On the Economists' use of
Ordinary language typically uses
rent to mean a recurring payment for the use of some good or service, especially for the use of land. The word has various other meanings in ordinary language; but, in economics,
rent is used to mean something given in exchange, above and beyond what would have been the minimum necessary to effect the exchange in the absence of some restraint of trade. Usually, this concept is applied to pecuniary payment for a good or service above and beyond the minimum necessary to get that good or service, but one should see that exchanges without money might still involve such increased payment of one good or service for another, and that the same basic idea could be applied to cases in which someone were compelled to deliver more of a good or service than the minimum otherwise necessary to secure some amount of money.
It's mostly because of David Ricardo (18 April 1772 – 11 September 1823), an influential economist, that
rent has this meaning. Ricardo used the word
rent to refer to payment for the indestructible powers of land. That is to say that
rent meant payment for the use of those properties of land that were not diminished by use; payment for harvesting things such as preëxisting plants and minerals would not, strictly speaking, be rent. Perhaps the only thing that could literally meet this criterion would be specific area, but Ricardo favored simplified models, so one might consider highly durable or naturally renewed properties as indestructible.
In Ricardo's mind, if someone renting land were given a right to cut down trees already on the land, or to quarry marble from it, then this right were essentially of the same sort as the right of someone buying lumber or stone at a mill; we certainly don't label the prices of such commodities as
rent. Ricardo wanted to identify what were distinctive and essential in what we called
rent, and to reserve the word
rent just for those components of payments.
Ricardo imagined land as of different qualities, even when viewed only in terms of indestructible properties, but imagined the existing quantities of lands of each quality as not something ever increased by human action. And, in the context of his models, he concluded that rent were not determined by its cost of manufacture nor otherwise by some minimum below which the land-owner could not afford to produce it; rent, according to Ricardo, were purely an artefact of monopoly in the provision of land.
So long as this belief prevailed, it was natural for economists to extend the use of the word
rent to other payments which they regarded as perfectly analogous. The word
rent came to stand for any payment above and beyond the minimum necessary to effect an exchange were there a non-monopolistic market. And, even when most economists moved away from Ricardo's theory, as classical economics yielded to more thorough-going marginalism, they held onto this extended use of the term
Because this use of
rent can certainly be confusing, both when economists are interacting with lay-persons and when economists are attempting to discuss markets in which commodities are leased, sometimes instead of the bald word
rent, they use the term
economic rent. (This solution is imperfect, as that term can in ordinary language refer to a leasing payment which is in some sense reasonable for a lessee or potential lessee to bear.)
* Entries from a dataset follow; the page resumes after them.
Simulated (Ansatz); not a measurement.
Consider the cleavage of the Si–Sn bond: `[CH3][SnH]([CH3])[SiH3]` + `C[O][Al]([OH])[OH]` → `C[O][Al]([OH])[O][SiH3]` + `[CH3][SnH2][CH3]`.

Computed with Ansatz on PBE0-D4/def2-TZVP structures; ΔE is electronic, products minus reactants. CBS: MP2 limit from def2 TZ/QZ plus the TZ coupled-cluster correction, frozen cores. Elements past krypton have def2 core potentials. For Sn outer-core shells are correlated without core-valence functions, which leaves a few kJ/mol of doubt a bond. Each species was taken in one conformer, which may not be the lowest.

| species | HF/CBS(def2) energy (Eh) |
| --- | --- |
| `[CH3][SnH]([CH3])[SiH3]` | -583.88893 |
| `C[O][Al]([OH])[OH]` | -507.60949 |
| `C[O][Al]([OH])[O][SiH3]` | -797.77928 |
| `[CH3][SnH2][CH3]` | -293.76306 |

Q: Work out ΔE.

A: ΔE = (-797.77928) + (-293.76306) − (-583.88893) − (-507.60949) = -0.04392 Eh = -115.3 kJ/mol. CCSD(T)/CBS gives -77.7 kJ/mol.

Economic rent, and the pursuit of rent — called
rent-seeking — are considered quite important by most economists.
Rent-seeking, perhaps often unconscious but certainly almost never acknowledged, is wide-spread, and explains a very great deal of the political process.
Rents cannot be paid unless they are paid by someone; often, those paying them do not even realize that they are bearing these costs, or mistake their sources. Worse, rents typically transfer wealth inefficiently, with more lost by whoever is made to pay the rent than would be lost by some other transfer mechanism. Still worse, rent-seeking imposes costs even when it is unsuccessful.
Within a neo-classical framework,
economic rent) might be alternately be defined as something given in exchange, above and beyond the opportunity cost of producing that for which it is exchanged. When the frequent assumptions of complete preferences, continuous divisibility of goods and of services, and ignorability of small costs hold, this new definition is equivalent to the original definition. But, exactly because one ought not to over-commit to those assumptions, it is best not to adopt the alternate definition as such.
I have encountered professors of economics asserting things to be rents that certainly were not. For example, one simply declared that the salary of a specific basketball player were a rent, but the professor had lost himself in a taxonomy which imagined the player simply as playing basketball or as idling. In fact, the player could have played for teams other than the one that hired him, and could have applied his abilities to something other than playing in professional basketball. If there were a rent in his salary, it may not even have been the major portion.
* This entry is primarily infrastructural. I want to be able to refer to rent and to rent-seeking in later entries, without there defining the associated terms.